The construction of the watercraft 11 and the jet propulsion unit 25 as 
thus far described may be considered to be conventional. That is, the 
portion of the watercraft 11 and jet propulsion unit 25 as thus far 
described form no part of the invention but rather the environment in 
which the invention can be practiced. 
In accordance with the invention, a portion of the water pumped by the 
impeller 31 is diverted for any of a plurality of purposes, as will be 
described. This water is diverted to a separator, indicated generally by 
the reference numeral 54, and constructed in accordance with an embodiment 
of the invention. The separator 54 is shown in most detail in FIGS. 3-8, 
although it does appear out of position in FIGS. 1 and 2. 

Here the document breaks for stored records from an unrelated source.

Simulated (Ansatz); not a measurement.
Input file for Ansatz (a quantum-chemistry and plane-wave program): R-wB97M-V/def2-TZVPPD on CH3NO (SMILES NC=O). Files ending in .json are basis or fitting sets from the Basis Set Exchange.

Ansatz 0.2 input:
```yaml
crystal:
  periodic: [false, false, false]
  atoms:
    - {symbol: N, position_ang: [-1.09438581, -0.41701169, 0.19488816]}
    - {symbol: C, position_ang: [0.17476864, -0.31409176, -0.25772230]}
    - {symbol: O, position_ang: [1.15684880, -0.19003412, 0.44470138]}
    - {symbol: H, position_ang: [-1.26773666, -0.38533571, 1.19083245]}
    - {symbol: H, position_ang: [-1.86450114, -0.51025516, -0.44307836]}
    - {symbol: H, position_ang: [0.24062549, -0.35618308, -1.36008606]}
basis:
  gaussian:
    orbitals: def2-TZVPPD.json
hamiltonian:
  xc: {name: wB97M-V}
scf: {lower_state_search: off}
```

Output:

The water separator 54 has a generally rectangular configuration as viewed 
in side elevation and is formed by an outer housing 55 that has pairs of 
side lugs 56 and 57 which engage bosses 58 formed on the flanges 35 and 36 
of the straightening vane housing 34. These bosses 58 have tapped holes 
and the lugs 56 and 57 have apertures 59 so as to receive threaded 
fasteners (not shown) so as to affix the separator 54 to the jet 
propulsion unit 25. In addition, there is provided an upper boss or recess 
61 in which an opening 62 is formed so as to pass a further threaded 
fastener. In a like manner, a lower cross piece 63 is formed with a 
further opening 64 so as to receive an additional threaded fastener so as 
to complete the securement of the separator 54 to the jet propulsion unit 
25. 
The jet propulsion unit housing portion 34 has a generally cylindrical 
inner surface 65 in which a water diversion opening 66 is formed at a 
point below the rotational axis 60 of the impeller shaft 24 and impeller 
31. It will be noted that the lower wall which defines the opening 66 
extends generally horizontally while the upper wall is tapered upwardly 
and outwardly. 
The separator 54 and particularly its housing 55 defines an internal cavity 
67 which forms in part an opening 68 that registers with the jet 
propulsion unit housing portion opening 66. The opening 68 is defined in 
part by a pair of downwardly inclined lower surfaces 69 and 71 which face 
the opening 66 as shown in FIG. 4. A projection 72 is formed in the face 
of the housing 55 which extends into the jet propulsion unit housing 
opening 66 but which terminates outwardly of the inner surface 65. Also, 
it should be noted that the protrusion 72 is somewhat essentric to the 
shape of the cavity 67. This is because the cavity 67 is disposed somewhat 
eccentrically to the opening 66 in the housing portion 34 so as to cause a 
labyrinthine type of water flow through the housing cavity 67. In 
addition, the forward edge of the projection 72 will tend to obstruct 
large foreign particles from entering into the cavity 67 of the separator 
54. Smaller particles, indicated at 74 may, however, reach the opening and 
try to enter the cavity 67. However, these particles 74 will be separated, 
in a manner to be described, and returned into the jet propulsion unit 25 
in the path shown by the arrow 75 in FIG. 4. 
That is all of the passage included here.